Based in Sydney, Australia, Foundry is a blog by Rebecca Thao. Her posts explore modern architecture through photos and quotes by influential architects, engineers, and artists.

An Unexpected Progression: Blind Melon Guitarist Still Rocks, but Thrives on Small-Town Life

An Unexpected Progression: Blind Melon Guitarist Still Rocks, but Thrives on Small-Town Life

Nathan Towne, left, and Swarthmorean Rogers Stevens at waR3house3 in Swarthmore. Towne has played bass with Blind Melon since 2015. Stevens has been with the band since its inception in 1990. Photo: Robert L. Richardson

Nathan Towne, left, and Swarthmorean Rogers Stevens at waR3house3 in Swarthmore. Towne has played bass with Blind Melon since 2015. Stevens has been with the band since its inception in 1990. Photo: Robert L. Richardson

The very next day after I met Rogers Stevens, I was in the CVS south of Swarthmore on Route 320 when “No Rain” started playing on the overhead sound system. Stevens, an attorney and a guitarist, lives in town — it was probably just as likely that he’d have been in the CVS as that I was. “No Rain,” which topped the charts in the early nineties, is a song with an immediately recognizable jangly electric guitar intro, and it was Stevens who played it. 

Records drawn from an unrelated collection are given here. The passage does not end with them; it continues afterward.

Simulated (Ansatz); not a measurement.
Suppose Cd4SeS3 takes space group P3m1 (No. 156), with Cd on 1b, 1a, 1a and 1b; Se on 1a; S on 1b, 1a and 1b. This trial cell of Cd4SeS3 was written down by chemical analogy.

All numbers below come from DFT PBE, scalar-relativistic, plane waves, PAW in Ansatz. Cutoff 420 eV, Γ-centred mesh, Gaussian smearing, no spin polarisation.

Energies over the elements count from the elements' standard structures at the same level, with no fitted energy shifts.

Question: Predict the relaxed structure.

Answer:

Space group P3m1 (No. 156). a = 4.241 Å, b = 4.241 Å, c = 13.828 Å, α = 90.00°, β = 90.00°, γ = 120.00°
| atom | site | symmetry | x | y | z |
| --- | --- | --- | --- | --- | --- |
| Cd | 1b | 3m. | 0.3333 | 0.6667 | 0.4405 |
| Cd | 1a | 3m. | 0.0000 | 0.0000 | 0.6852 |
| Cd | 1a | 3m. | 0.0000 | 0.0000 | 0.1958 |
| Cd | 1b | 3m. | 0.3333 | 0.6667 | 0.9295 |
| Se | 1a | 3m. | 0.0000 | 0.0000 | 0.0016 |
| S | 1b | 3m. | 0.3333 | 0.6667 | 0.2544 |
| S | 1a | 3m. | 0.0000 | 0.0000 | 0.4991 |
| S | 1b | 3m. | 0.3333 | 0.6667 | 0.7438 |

“No Rain” was the runaway hit single from the rock group Blind Melon’s eponymous 1993 debut album. Stevens seems like the kind of guy who’d get a kick out of hearing the song, almost 30 years later, in the local CVS. 

“No Rain” is a notably catchy tune, and the band’s lead singer when it was released, Shannon Hoon, had a high-pitched, ragged voice that made Blind Melon’s sound immediately recognizable. The band toured with the big names of the day, like Soundgarden, Pearl Jam, and Guns N’ Roses. They played to a sea of listeners at Woodstock ‘94, where the overall attendance was estimated upwards of 350,000. Then, touring in support of their second album in 1995, Hoon unexpectedly died. At a loss, the band foundered. 

Support at Home

Jump ahead to 2006. That year the band regrouped with new vocalist, Travis Warren. Within two years, they released a new album and were touring again. Rogers had married by then and was living with his wife Joanna in New York City. Not long after their first child was born, he went on tour for ten months. “Joanna was in New York pushing a stroller around—that wasn’t so great,” he recalls.

Joanna was a Swarthmore native, and her parents still lived in town. “We decided to come down here where she’d have more support,” Stevens says. “But then I ended up stopping touring — and going to school.” 

The band had hit another impasse, with vocalist Travis Warren dropping out of the band mid tour. (He would partner back up with the group in 2010.) 

“The band sort of imploded in 2008,” Stevens says. “We had something like 30 sold-out shows booked. We’d rebuilt our careers to an extent and were playing theaters and drawing well. And . . . stuff happened. We ended up cancelling all those dates. And I just thought at the time, I’ve had it. It took the wind out of my sails and I made a hard left turn. A month later I was in class at [Delaware County Community College].” 

Stevens hit upon the expedient, unusual for a rock musician, of getting a job in the real world. Like his father, he opted to become an attorney. But, having chosen rock over college after graduating high school in his Mississippi hometown, he was starting at zero from the point of view of getting the schooling done. 

Lawyering Up

Stevens crammed four years of undergraduate work into two-and-a-half years, first at DCCC and then at Temple University. After that, he studied law at the University of Pennsylvania. These days, he’s an associate in labor law at Pepper Hamilton LLP. 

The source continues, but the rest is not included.